Still, we can only detect this problem at runtime. It would be better if we could detect and prevent this problem at compile-time. That is, if we get a compilation error trying to construct an invalid object.

Let’s now consider another example:

var instance =
    new DocumentTranslationResult(
        result: ResultType.Success,
        translatedDocument: document,
        pageErrors: null,
        error: serviceError); 

Again, this is clearly a programmer mistake.

This code will compile and will not give us a runtime exception when executed. When debugging the application, the programmer might hover over the instance variable and see a non-null value for the Error property and incorrectly think that this result represents a failed result.

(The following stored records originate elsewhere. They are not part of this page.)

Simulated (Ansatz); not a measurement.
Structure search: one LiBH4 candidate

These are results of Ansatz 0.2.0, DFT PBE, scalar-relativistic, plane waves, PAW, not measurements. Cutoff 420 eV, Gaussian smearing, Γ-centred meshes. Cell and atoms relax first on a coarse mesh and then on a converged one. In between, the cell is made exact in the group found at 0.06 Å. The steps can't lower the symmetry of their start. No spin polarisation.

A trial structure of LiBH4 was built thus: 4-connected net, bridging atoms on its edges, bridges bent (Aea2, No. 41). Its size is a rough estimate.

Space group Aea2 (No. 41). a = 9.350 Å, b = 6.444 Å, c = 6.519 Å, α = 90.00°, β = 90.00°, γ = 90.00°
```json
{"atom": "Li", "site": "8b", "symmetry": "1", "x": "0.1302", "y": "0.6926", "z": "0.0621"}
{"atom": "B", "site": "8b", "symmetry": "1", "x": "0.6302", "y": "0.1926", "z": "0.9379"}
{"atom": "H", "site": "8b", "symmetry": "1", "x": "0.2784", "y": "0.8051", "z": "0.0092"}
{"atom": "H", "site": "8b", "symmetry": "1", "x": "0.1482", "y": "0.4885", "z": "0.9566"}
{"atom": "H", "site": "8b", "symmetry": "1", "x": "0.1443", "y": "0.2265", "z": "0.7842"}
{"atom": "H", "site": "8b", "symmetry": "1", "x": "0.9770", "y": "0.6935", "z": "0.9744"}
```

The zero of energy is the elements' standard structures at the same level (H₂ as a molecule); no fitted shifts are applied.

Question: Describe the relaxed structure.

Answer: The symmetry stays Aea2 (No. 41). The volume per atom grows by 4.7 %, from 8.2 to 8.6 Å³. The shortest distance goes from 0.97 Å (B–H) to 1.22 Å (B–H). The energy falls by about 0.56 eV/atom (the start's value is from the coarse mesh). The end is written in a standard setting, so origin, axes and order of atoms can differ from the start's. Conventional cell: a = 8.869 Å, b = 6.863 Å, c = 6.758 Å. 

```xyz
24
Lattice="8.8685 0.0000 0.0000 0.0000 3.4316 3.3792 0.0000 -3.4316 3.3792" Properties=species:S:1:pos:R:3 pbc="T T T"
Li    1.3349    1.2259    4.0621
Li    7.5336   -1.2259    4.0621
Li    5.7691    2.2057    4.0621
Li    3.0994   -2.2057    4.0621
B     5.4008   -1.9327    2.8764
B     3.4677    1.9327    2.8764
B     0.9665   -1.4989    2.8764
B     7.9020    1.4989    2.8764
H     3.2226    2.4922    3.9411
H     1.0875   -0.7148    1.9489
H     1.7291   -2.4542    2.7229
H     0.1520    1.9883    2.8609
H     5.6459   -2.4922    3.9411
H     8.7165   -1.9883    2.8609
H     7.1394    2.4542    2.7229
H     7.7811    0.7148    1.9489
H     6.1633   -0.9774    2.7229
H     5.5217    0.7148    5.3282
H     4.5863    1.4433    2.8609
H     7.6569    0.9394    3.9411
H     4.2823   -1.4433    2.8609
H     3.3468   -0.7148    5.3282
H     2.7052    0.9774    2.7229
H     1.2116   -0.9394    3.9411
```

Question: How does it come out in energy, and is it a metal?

We can mitigate this problem by throwing an exception when the result argument is Success and the error or the PageErrors arguments are non-null. Such invalid state checking in the constructor acts as documentation that helps programmers understand which states are valid and which are not.

There is a better option!

Let’s remove the constructor and add these three constructors instead:

public DocumentTranslationResult(Document translatedDocument)
{
    Result = ResultType.Success;
    TranslatedDocument = translatedDocument;
}

public DocumentTranslationResult(
    Document translatedDocument,
    ImmutableDictionary<int, ImmutableArray<string>> pageErrors)
{
    Result = ResultType.PartialSuccess;
    TranslatedDocument = translatedDocument;
    PageErrors = pageErrors;
}

public DocumentTranslationResult(
    string error)
{
    Result = ResultType.Failure;
    Error = error;
}

This is better. Now it is harder for the programmer to make the mistakes he/she made before. With this change, only the following three ways of constructing the object will result in a successful compilation:

var instance1 = new DocumentTranslationResult(document);

var instance2 = new DocumentTranslationResult(document, pageErrors);

var instance3 = new DocumentTranslationResult(serviceError); 

Now, these constructors act as the documentation for valid states.

Still, one can argue that by looking at the four properties of this class alone (without looking at the constructors), one cannot easily understand which combinations of values are valid and which are not.

Consider what happens if you want to use IntelliSense to view the properties of a variable of type DocumentTranslationResult. Here is how it looks like in Figure 3:

intellisense-document-translation

Figure 3: IntelliSense for DocumentTranslationResult

All that the programmer can determine from this is that this object has four properties.

This doesn’t tell her/him which combinations are valid and which are not. The programmer has to go and see the constructors to understand which combinations are valid and which are not.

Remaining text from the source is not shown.